NGC 1365 is a lovely spiral galaxy with an active galactic nucleus (AGN), a supermassive black hole at the center of the galaxy that emits at a very high luminosity as it accretes matter. Most of what we know about AGN comes from spectral observations. For example, X-ray spectra taken of NGC 1365 show iron (Fe) emission lines, but they are broad and distorted. There are two theories about the origin of this broadening. The first (relativistic reflection) assumes that the X-rays from the black hole are reflecting off the inner accretion disk, which is moving at relativistic speeds due to the rapid rotation of the black hole. These relativistic effects are broadening the emission lines from the Fe in the accretion disk. The second theory (absorption) claims the X-rays are passing through clouds of gas in NGC 1365 between us (the observers) and the black hole, and absorption by the gas is causing line broadening.

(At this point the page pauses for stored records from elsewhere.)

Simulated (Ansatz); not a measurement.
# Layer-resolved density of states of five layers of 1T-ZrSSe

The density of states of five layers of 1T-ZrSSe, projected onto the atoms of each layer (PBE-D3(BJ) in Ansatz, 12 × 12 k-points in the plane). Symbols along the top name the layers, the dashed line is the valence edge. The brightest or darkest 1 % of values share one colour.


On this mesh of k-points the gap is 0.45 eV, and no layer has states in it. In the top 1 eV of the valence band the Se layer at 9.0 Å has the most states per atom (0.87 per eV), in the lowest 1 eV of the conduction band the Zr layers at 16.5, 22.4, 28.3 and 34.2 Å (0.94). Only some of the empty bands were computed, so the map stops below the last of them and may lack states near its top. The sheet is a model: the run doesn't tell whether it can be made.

So far, it has been impossible to tell the difference between these two scenarios based on the observed spectra. Recently, other researchers have claimed that the black hole at the center of NGC 1365 is spinning extremely fast, but those results were based on the assumption that relativistic reflection was responsible for the observed line broadening. Risaliti, et al., investigated this claim by using new spectral observations of NGC 1365 to determine whether relativistic reflection contributed to the Fe line broadening.

Observations and Analysis

The authors used the X-ray Multi-Mirror Mission (XMM-Newton)  and the Nuclear Spectroscopic Telescope Array (NuSTAR) to measure the spectrum of NGC 1365 from 3-80 keV. These data are shown in Fig. 1.

XMM and NuSTAR spectra

Fig. 1: XMM and NuSTAR spectra of NGC 1365. The XMM data is shown in the inset and two sets of NuSTAR data are shown in black and red in the main panel. The green line shows the usually featureless continuum. Note the excess emission from 5-7 keV and 10-80 keV. These are typical signatures of relativistically broadened emission lines.

The authors used two models to try to reproduce the data. The first, Model 1, includes reflection from a rapidly rotating inner accretion disk plus an absorbing cloud that varied as it passed in front of the black hole and only partially covered the X-ray source. The second, Model 2, only considered variable, partially covering absorbers, with no relativistic reflection. Using only the XMM-Newton data, the authors could not distinguish between the two models. But Model 2 (with one absorbing cloud) could not reproduce the NuSTAR data, while Model 1 could within about 5%. The authors modified Model 2 to include three absorbing clouds with different densities and were able to fit the NuSTAR data. Now they had two models that fit the data: Model 1, including both relativistic reflection and absorption, and a three-cloud Model 2, including only absorption. To compare the models, the authors ran an F-test, which showed that the probability of this three-cloud Model 2 being more acceptable than Model 1 was only 8×10-5 . Also, the three-cloud model would be inconsistent with optical and infrared observations of NGC 1365. Because of this, the authors determined Model 1 was more consistent with the observations.

Data with models

Fig. 2: (a) shows the spectra from XMM (black) and NuSTAR (green) with the two models described in the paper. Model 1 (red dashed line) includes relativistic reflection and fits both data sets well, while Model 2 (blue line) cannot reproduce the NuSTAR data. (b) shows the data-to-model ratio for Model 1 (red) and Model 2 (blue).

Results and Conclusions

The authors concluded that relativistic reflection from the accretion disk does contribute to the observed line broadening. Using the relativistic reflection model and the observational data, they calculated the black-hole spin parameter a*,

a* = \frac{J c}{G M^{2}}

 

 

where J is the angular momentum of the black hole, c is the speed of light, G is the gravitational constant, and M is the mass of the black hole. The authors determined that for NGC 1365, a* ≥ 0.84. This agreed with previous observations of NGC 1365 (which depended on the assumption that relativistic reflection was occurring). The authors of this paper confirmed previous results and validated the previous authors’ assumptions.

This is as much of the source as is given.